CMP EMBEDDED.COM

Login | Register     Welcome Guest  
HOME DESIGN PRODUCTS COLUMNS E-LEARNING CONFERENCES CODE FORUMS/BLOGS NEWSLETTERS CONTACT FEATURES RSS RSS

Linux for Real-Time Systems: Strategies and Solutions



TechOnline

The Linux operating system, specifically the Linux kernel, was designed and tuned by its creator, Linus Torvalds (and others) to provide a combination of throughput and fairness in the allocation of CPU resources. But, as Linux continues to move into industrial and embedded computing environments, other requirements come to the fore. Specifically, there is a growing need for guaranteed response to external events. Also, the application designer may need to rigorously control the allocation of CPU resources.

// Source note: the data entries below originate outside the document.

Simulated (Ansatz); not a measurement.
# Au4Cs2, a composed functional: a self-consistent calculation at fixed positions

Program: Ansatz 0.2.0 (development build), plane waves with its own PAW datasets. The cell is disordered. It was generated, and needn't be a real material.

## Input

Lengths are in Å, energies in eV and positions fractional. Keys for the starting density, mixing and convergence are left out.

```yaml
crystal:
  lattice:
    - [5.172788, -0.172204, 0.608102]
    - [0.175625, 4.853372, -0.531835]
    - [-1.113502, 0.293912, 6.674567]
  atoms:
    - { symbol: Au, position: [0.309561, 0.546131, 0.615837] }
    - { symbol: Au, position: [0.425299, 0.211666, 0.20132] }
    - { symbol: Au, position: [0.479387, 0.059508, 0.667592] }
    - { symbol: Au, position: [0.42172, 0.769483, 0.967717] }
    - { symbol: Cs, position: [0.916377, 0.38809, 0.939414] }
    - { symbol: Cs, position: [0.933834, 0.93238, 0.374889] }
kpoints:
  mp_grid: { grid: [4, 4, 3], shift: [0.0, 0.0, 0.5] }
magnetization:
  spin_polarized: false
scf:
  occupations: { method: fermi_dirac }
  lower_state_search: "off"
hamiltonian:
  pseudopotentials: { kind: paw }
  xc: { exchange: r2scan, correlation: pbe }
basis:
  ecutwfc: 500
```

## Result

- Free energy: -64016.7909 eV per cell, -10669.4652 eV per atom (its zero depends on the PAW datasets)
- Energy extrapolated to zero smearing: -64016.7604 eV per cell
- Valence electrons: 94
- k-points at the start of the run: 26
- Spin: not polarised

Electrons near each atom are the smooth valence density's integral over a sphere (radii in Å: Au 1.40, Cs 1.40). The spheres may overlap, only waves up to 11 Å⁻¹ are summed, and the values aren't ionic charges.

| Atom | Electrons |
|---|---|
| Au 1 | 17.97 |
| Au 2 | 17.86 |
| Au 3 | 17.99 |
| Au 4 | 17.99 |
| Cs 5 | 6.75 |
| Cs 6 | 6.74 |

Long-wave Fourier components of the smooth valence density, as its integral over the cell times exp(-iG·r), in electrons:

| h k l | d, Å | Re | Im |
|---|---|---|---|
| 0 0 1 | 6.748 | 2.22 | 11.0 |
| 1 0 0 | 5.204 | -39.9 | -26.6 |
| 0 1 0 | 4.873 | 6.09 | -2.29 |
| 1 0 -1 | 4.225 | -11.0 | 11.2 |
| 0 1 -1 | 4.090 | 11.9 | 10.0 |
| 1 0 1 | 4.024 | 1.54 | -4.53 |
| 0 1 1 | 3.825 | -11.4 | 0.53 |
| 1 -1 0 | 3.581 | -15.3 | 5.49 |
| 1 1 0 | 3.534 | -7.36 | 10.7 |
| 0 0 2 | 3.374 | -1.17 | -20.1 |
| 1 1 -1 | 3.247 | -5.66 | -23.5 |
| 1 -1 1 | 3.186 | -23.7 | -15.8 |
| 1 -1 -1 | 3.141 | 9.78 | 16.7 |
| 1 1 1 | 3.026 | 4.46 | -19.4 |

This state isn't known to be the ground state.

Three critical areas of kernel design impact responsiveness:

  1. External interrupt management
  2. Process (thread) preemptability
  3. Process (or thread) scheduling.

Here, the term "process" refers to the primary schedulable entity in the Linux kernel. Many operating systems directly schedule threads as entities separately represented in kernel data structures, and, in those cases, the term "thread" would be appropriate. However, because Linux uses most of the internal data structure of a process to represent a single thread, "process" is more appropriate.


External Interrupt Management
When an external interrupt occurs, an external interface and/or device needs attention or service. A system considered real-time must respond within a critical time window to many types of external interrupts. Hard real-time systems are those where failure of the system to respond by a particular deadline results in catastrophic failure of the control system. In other words, the deadline (whatever it may be) cannot be missed.

Soft real-time systems are those where the system under control degrades with increasing delays in responding to interrupts, but doesn't suffer a catastrophic failure. So missed deadlines, while not desirable, are allowable (because the event can be retried and/or recovered).

An important issue in external interrupt management is the use of an interrupt-off processor mode. Such a mode can be used to ensure the kernel is not reentered—when the hardware acknowledges an external interrupt and then executes a software interrupt handler. Reentrancy is a problem relative to critical sections of code execution, which must be executed from beginning to end without intervening operations to ensure correctness. A simple example of a critical section occurs when we increment a global integer variable—implemented in most machine architectures as a load from memory, an increment in a register, then a store back to memory. Intermixing these three operations across multiple execution streams will cause errors in the value of the stored integer.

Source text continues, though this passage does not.